Christopher Peter, director of the University of Cape Town Irma Stern Museum, discusses the life and work of the pioneering South African artist, whose 1946 masterpiece, The Watussi Chief’s Wife, will be offered on 14 December
‘Irma’s epic life spans the most extraordinary South African years — and the most extraordinary years of the 20th century,’ says Christopher Peter, director of the University of Cape Town Irma Stern Museum.
Stern was born in 1894 in Schweizer-Reneke, a frontier town in the former South African province of Transvaal. The child of Jewish-German parents, Stern's father made his fortune as a cattle farmer and goods trader to South African gold miners, and Irma and her brother Rudi grew up in relative comfort.

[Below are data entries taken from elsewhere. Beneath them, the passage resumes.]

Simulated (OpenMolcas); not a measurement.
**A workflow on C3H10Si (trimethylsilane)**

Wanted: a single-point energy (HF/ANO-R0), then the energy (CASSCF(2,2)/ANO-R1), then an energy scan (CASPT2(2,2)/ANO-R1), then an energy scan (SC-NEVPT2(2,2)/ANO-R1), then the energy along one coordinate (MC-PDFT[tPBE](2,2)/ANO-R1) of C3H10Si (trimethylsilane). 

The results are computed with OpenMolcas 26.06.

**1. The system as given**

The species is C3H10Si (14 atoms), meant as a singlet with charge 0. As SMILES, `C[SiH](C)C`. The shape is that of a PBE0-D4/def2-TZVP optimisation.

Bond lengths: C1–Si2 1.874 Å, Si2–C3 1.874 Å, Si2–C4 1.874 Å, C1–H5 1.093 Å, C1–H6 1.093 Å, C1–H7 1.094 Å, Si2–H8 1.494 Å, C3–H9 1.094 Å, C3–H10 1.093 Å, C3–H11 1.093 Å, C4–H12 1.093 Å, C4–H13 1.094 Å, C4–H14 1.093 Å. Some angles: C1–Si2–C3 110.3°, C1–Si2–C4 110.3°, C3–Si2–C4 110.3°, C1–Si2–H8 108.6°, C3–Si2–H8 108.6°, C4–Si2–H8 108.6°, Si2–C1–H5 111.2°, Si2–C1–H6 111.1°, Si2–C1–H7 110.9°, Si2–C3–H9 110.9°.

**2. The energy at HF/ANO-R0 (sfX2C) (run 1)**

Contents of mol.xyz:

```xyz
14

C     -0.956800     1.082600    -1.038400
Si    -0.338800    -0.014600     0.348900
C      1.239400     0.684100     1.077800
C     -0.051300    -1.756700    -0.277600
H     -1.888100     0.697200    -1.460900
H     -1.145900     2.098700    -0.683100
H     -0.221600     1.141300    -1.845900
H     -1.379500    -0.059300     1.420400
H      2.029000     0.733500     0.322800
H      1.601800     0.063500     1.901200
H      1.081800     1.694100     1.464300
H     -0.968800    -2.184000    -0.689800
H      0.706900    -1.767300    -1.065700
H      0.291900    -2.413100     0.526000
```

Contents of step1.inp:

Her peaceful childhood came to an abrupt end with the internment of her Boer-leaning father during the South African War (1899-1902). Though he was soon released, the Sterns nonetheless relocated briefly to Germany. In subsequent years the family farming and business enterprises flourished, affording them a lifestyle which included constant travel between South Africa and Germany. It was on these journeys that Stern first experienced the allure of foreign cultures, which left a lasting impression.
On the eve of the First World War, Stern was in Germany with her family, unable to return to South Africa. It was here that her formal art studies began, both privately in Berlin and at the Academy in Weimar. During this time, she met and was greatly encouraged by Max Pechstein, the German Expressionist painter and founding member of the November Group. His influence would prove of vital importance to her development as an artist of Africa and Europe.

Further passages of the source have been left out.